However, this isn’t the end of the issue between the DPC and X, who is now asking the European Data Protection Board (EDPB), the EU body in charge of enforcing the bloc’s privacy laws, to decide whether the platform did breach any.
Dale Sutherland, Ireland’s data commissioner, said in a statement that he wants the EDPB to consider a “proactive, effective and consistent Europe-wide regulation,” about AI companies using social media posts to train their models.
‘Unwarranted and unjustified’
This is the latest setback for Elon Musk and his two companies, X and xAI, the company behind Grok.
The European Centre for Digital Rights (monikered “none of your business”) launched another nine complaints in August against xAI for allegedly breaching 16 articles of the EU’s privacy laws.
Euronews reached out to X and xAI but did not receive an immediate reply.
In an August 8 post from their Global Governance Affairs team, X called the DPC’s order “unwarranted, overboard and singles out X without any justification”.

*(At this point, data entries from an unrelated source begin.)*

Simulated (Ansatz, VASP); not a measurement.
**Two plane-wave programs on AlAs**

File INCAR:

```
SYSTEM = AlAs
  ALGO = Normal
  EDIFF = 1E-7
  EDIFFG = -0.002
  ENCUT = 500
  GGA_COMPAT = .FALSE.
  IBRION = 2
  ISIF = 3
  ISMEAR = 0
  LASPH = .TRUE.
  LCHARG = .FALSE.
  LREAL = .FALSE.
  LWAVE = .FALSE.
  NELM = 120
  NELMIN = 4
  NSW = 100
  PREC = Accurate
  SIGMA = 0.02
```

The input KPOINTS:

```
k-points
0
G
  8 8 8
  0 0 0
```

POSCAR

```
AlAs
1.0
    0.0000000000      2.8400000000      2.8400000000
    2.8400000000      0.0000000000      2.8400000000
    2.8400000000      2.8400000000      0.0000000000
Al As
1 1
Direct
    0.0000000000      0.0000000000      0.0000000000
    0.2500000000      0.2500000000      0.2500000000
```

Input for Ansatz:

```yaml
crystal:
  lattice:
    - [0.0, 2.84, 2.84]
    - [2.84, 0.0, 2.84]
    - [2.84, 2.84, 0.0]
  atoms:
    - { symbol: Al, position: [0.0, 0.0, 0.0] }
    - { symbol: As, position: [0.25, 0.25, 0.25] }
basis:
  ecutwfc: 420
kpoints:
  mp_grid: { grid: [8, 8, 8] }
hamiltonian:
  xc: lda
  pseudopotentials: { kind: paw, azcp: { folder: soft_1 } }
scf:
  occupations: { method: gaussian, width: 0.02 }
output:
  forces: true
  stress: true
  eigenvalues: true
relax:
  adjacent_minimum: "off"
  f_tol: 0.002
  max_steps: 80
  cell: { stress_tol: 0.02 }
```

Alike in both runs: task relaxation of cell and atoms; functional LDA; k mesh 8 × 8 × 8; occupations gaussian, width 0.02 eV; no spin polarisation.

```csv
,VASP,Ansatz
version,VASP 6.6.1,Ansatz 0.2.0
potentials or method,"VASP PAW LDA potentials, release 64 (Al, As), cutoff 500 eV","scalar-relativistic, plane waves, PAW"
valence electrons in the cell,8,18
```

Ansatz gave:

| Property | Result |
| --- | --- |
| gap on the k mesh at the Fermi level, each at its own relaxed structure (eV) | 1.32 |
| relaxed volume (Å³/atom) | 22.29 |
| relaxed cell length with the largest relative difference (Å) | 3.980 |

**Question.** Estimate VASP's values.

“While many companies continue to scrape the web to train AI models with no regards for user privacy, X has done everything it can to give users more control over their data,” it continued.
X said in August they would challenge the DPC’s initial complaint with “all available avenues,” but it’s not clear what option, if any, it has chosen.
The EDPB has one month to adopt a decision by a two-thirds majority from a case’s referral date, according to their website.
X could be fined up to 4 per cent of global income to a maximum of €20 million or a permanent ban on data collection if the EDPB finds they have violated the EU’s privacy laws.